I just see the police checking for speed too often on roads where it’s easy to go over the limit, like the Kapiti Expressway, where I believe they should focus on e.g. 50km/h areas, checking for red light runners, alcohol, and tailgating.
Interesting! I have never seen police on the Transmission Gully/Kāpitiexpressway stretch of road except for police travelling along it. Never seen a speed trap.
I also think we are headed for a future with police playing a smaller part in speed detection (and cameras playing a bigger part).
We could probably keep many of the 80kph roads at 100kph if you had confidence people would actually drive at 100. Camera enforcement will play a big part in future I feel, the culture change to get people sticking to the posted speed limit.
In The Netherlands, speed traps are done by a separate unit, they’re not police officers. It’s also fully automated and a separate speed tracked process within the legal system, anything below 30 km/h is fully automated & car owners are automatically invoiced and assumed in the wrong if caught in a speed trap. You have to go through many loops to appeal. It’s a massive cash grab system and seen as just another tax as it’s used to pay for completely unrelated things, like free school books.
While most people adhere to the limits, many people still exceed the limits as it’s mostly safe to do so.
The low road toll there is mainly contributed to the very safe roads, and e.g. no crossings and traffic lights at 100km/hour roads, like here in NZ.
One problem NZ has is that things are far away from each other, and it’s mountainous.
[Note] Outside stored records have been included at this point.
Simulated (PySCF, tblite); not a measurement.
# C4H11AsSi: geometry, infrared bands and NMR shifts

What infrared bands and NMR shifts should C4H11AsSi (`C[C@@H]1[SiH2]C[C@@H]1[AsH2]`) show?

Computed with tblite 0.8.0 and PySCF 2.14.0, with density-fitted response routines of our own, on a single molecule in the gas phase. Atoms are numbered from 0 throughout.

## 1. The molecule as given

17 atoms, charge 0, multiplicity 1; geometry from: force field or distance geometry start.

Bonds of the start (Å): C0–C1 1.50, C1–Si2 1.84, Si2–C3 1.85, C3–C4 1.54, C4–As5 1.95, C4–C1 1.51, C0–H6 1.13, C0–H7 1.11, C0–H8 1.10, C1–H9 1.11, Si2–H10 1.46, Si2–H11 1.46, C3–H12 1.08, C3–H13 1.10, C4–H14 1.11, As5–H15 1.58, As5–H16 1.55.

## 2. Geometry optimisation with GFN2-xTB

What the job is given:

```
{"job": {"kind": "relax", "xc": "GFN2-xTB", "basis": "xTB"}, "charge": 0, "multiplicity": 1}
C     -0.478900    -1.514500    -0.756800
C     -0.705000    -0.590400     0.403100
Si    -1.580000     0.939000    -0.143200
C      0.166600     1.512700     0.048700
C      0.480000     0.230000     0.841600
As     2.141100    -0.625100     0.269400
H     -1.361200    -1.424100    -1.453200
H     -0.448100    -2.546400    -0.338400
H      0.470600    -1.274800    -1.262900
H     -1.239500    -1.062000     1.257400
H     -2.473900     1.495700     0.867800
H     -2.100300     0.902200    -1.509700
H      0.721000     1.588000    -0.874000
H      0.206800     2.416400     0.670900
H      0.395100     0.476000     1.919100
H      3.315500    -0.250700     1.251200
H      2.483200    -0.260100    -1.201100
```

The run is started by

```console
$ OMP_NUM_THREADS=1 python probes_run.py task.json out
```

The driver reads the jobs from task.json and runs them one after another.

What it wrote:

That means we spend a lot more time driving long distance than people in The Netherlands, and this driving is largely on long, windy, poor quality roads. The roads are poor quality because we need so many of them compared to the population.
We have less than 20 people per km^2, vs The Netherland’s 500+.
Yep true, think my comparison is not entirely fair. Also, in NL the taxes are a lot higher; e.g. road tax / month for a petrol car is what we pay here per YEAR, diesel cars are even more expensive. Plus, there’s an additional tax on new vehicles.
That’s a very long winded way of saying fixing the underlying issues is too hard, so we’re just going to slow everyone down.
Road to Zero is a 30 year plan with a multifaceted approach. There is progress on things like camera detection of phone use and people not wearing seatbelts, but technology and culture changes take time. Speed limits don’t take time, and help towards the goal.
Road to Zero is not some new idea someone at Waka Kōtahi thought up. It’s something in use in many countries around the world with it’s origins in the 90s.